Australia

Gold-silver ratio reaches highest level in 87 years from lowest level in 41 years

As technical indicators go, the ratio of gold price to silver prices, commonly referred to as the gold-silver ratio, is considered by precious metal traders to be one of the most reliable indicators for forward price movements in silver.

The gold-silver ratio indicates how many ounces of silver are required to buy one ounce of gold. In times where the ratio is relatively high, it acts as a leading indicator for a rise in silvers value.
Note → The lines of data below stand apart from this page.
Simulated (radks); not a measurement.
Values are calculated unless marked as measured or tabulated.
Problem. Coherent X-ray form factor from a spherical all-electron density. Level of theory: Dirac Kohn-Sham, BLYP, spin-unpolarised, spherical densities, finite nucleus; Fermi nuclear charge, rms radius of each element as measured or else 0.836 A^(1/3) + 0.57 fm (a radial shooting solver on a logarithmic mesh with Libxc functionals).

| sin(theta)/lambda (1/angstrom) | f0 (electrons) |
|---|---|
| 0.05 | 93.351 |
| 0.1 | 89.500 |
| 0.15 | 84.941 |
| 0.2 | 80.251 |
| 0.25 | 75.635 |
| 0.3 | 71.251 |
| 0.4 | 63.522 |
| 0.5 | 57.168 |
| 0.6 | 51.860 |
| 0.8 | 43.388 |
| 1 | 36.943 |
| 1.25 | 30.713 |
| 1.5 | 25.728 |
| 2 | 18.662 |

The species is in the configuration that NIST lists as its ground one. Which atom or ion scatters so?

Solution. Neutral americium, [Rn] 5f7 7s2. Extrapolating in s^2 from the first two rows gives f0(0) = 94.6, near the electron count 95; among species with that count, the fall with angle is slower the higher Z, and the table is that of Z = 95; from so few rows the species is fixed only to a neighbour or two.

Previously the highest the ratio has ever been was 132 to 1 in 1933 when the US government invoked Executive Order 6102 and forced US citizens to sell all but a small portion of their gold and silver holdings to the Federal Reserve.

More recently the highest the ratio has reached is 97.3 to 1 in February 1991 (Figure 1), at the height of a global economic recession.

After this high in the ratio, the silver price rose in a continued uptrend from an average price US$3.74/ounce in February 1991 to US$6.84/ounce in February 1998, an increase of 83%.

Figure 1: Gold-Silver Ratio since 1990. Source: Mining and Metals Research Corporation Ltd.

In June 2003, after a sustained five-year period of lower gold-silver ratios, the gold-silver ratio reached a high of 78.7:1, over the next five years the silver price rose from US$4.53 to a high of US$19.32/ounce in March 2008, (Figure 1) an increase of 326%.

A spike in the gold-silver ratio in December 2008 to 79.3:1, associated with another global recession, was a leading indicator of a 315% increase in the silver price from US$10.29/ounce in December 2008 to US$42.7 in April 2011 (Figure 1).

The gold-silver ratio has now risen from a low of 34.7:1 in April 2011, its lowest level since 1979, to its highest level in 87 years of 111.7:1 in April 2020, before reducing to 90.6:1 in July on the back of a 35% rise in the silver price over just three months (Figure 1).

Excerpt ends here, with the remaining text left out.